Tennessee Vehicle Registration Cost

Tennessee has one of the more distinctive sales tax structures in the US: 7% state tax on the FULL purchase price, plus a "single article tax" of 2.75% on the portion between $1,600 and $3,200 (max $44), plus local sales tax of 2.25-2.75% applied ONLY to the first $1,600 of purchase. The combined effective rate on a typical $35,000 vehicle works out to roughly 7.2% — counterintuitively LOWER than the headline 9.25-9.75% you'd see in retail stores, because local tax doesn't scale with vehicle price. Beyond sales tax: $29/year state registration, county wheel taxes from $0 to $55 (36 of 95 counties have none), $14 title fee, and a stiff EV surcharge of $200/year (rising to $274 in 2027). Tennessee has no state income tax, so vehicle fees and the gas tax carry more weight in funding state operations. A new $35,000 vehicle in Davidson County (Nashville, $55 wheel tax) runs about $2,617 in first-year costs; in a no-wheel-tax county that drops to about $2,562.

First-year total
$2,573
on a $35,000 new gas vehicle
Annual renewal
$59
recurring
Sales tax
$2,490
one-time on $35,000

Calculate your cost

Itemized breakdown

State Registration Fee (annual) $29
County Wheel Tax (typical) (annual) $30
Title Fee $14
License Plate Fee $10
Sales Tax $2,490
First-year total $2,573
Annual renewal thereafter $59

How Tennessee calculates registration

Sales tax

Tennessee charges 7% state sales tax , with typical local rates around 2.5% (range: 2.25%–2.75%). Trade-in credit: full. Tax basis: purchase price.

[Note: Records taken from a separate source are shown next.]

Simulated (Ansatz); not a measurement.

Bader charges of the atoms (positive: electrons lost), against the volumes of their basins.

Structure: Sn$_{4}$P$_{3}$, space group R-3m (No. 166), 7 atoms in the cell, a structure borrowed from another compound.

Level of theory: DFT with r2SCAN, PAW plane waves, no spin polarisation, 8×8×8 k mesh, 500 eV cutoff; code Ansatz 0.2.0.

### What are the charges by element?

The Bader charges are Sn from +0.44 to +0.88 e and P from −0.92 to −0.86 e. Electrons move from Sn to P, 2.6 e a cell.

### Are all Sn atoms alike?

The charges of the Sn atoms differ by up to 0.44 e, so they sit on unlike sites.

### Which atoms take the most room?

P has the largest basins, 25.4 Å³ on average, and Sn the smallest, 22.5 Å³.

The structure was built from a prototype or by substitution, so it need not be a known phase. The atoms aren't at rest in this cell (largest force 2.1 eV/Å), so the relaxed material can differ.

Tennessee's vehicle sales tax has three components that work together: (1) state sales tax of 7% on the FULL purchase price, (2) the "single article tax" of 2.75% applied to the portion of price between $1,600.01 and $3,200 (capped at $44), and (3) local sales tax of 2.25-2.75% applied ONLY to the first $1,600 of purchase. Our calculator includes #1 and approximates #3 via the $1,600 cap; the $44 single article tax adds a small amount not modeled here. Total tax on a $35,000 vehicle in Davidson County is approximately $2,530.

Electric vehicle surcharge

Tennessee charges an additional $200/year for electric vehicles.

Per TN Code §55-6-107. Battery EVs pay $200/year through December 31, 2026, rising to $274/year starting January 1, 2027 (indexed annually to inflation thereafter). Plug-in hybrids and conventional hybrids pay $100/year through 2027. Tennessee has no state income tax, so EV fees and the gas tax fund the bulk of state road maintenance.